On 11/07/2014 04:25 AM, Simos Xenitellis wrote:
Hi All,

I am a recent subscriber to the list and I have read with interest the
recent threads and I am trying to figure out the "what next?".
Developer resources in any project are generally very limited, so it's
important to get more people contributing.

Is there a test suite available that could show the expected behavior?
If not, let's try to build one, both the test-suite code plus the images

Regarding the color spaces and conversions, it should be easy to try to
make some of the the changes
(most of them sound like simple text substitutions),
compile the source and see how well it performs on the test-suite.
Any comments on that?


The text/code editor Geany can be used to do a file search in GEGL and GIMP for the following string (confine the search to *.c and *.h files): babl_format ("

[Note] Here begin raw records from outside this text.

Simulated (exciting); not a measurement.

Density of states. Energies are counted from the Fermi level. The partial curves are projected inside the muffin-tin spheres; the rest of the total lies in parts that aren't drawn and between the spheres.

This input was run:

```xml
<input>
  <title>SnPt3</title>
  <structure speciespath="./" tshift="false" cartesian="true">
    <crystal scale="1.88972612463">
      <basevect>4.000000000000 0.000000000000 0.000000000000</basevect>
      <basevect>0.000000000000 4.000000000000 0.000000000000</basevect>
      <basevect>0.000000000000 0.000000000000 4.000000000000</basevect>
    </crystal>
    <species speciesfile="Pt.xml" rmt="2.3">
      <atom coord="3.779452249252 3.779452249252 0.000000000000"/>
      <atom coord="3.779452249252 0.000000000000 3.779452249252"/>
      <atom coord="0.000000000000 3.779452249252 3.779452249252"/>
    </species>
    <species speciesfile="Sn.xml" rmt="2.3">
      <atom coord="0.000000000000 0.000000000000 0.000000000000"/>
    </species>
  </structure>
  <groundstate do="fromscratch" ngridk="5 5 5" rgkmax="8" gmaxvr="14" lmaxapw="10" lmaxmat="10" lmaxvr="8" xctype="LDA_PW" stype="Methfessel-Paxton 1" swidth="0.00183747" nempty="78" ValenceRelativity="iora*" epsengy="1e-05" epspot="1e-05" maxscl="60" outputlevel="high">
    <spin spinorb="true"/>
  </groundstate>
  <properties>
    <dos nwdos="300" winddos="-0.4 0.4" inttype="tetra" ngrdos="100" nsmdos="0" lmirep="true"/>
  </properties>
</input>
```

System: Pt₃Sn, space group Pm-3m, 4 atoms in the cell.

GEGL has 212 such strings. GIMP has 503.

Here are some example strings with the actual babl formats included (the list is not exhaustive):

babl_format ("Y' u8")
babl_format ("Y u32")
babl_format ("YA u32")
babl_format ("Y float")
babl_format ("Y' float")
babl_format ("Y'A float")
babl_format ("Y'CbCrA float")
babl_format ("R'G'B'A u8")
babl_format ("R'G'B'A u16")
babl_format ("R'G'B' float")
babl_format ("R'G'B'A float")
babl_format ("R'aG'aB'aA float")
babl_format ("CIE Lab alpha float")
and so on . . .

If I understand Jon Nordby correctly, all of these babl_formats really are supposed to be dedicated formats that were intended to be used only with images encoded using the sRGB primaries. Changing the intended meaning of these formats might break compatibility with other software that uses babl.

So new babl_formats need to be written to take the place of all the "dedicated sRGB only" formats. Then the text substitutions could be made.

The problem is made more complicated by the fact that babl does many of the calculations for GEGL and GIMP functions that use Y (in particular painting on a mask and making an grayscale copy of the image for use as a mask). Babl also does the conversions to the YCbCr and CIELAB formats for GEGL and GIMP.

So all the babl functions that currently use hard-coded sRGB parameters either need to be generalized to use parameters pulled from UserRGB (meaning whatever RGB working space the user chooses, which might in fact be sRGB, or might be ProPhotoRGB, or etc). Or else duplicate babl functions for UserRGB need to be written.

The same is true for GEGL and GIMP functions that use Y to calculate Luminance, except most likely for GEGL and GIMP there won't be any "side by side" generalized and sRGB-only functions. Instead the existing functions will all be generalized.

Only a few GIMP UI functions use RGB working-space-specific ("UserRGB") Y and XYZ values. This article lists where UserRGB Y and XYZ parameters need to be used: http://ninedegreesbelow.com/gimpgit/gimp-hard-coded-sRGB.html

To avert any possible confusion, when you open an image using GIMP, there is not and never has been a forced conversion from UserRGB to sRGB. The previously planned code that would have done so, never was written. If I understand Jon Nordby correctly, the development plan that would have required such code seems to have been put aside.

Currently only a few GIMP UI editing operations (that use Y to calculate Luminance or XYZ to convert to LAB) are affected by the "babl_format" assumption that the image really is an sRGB image. This article lists most of the GIMP UI functions that are currently only accurate for sRGB images: http://ninedegreesbelow.com/photography/users-guide-to-high-bit-depth-gimp.html

Hopefully Jon Nordby will point out any mistakes I might have made in the above summary.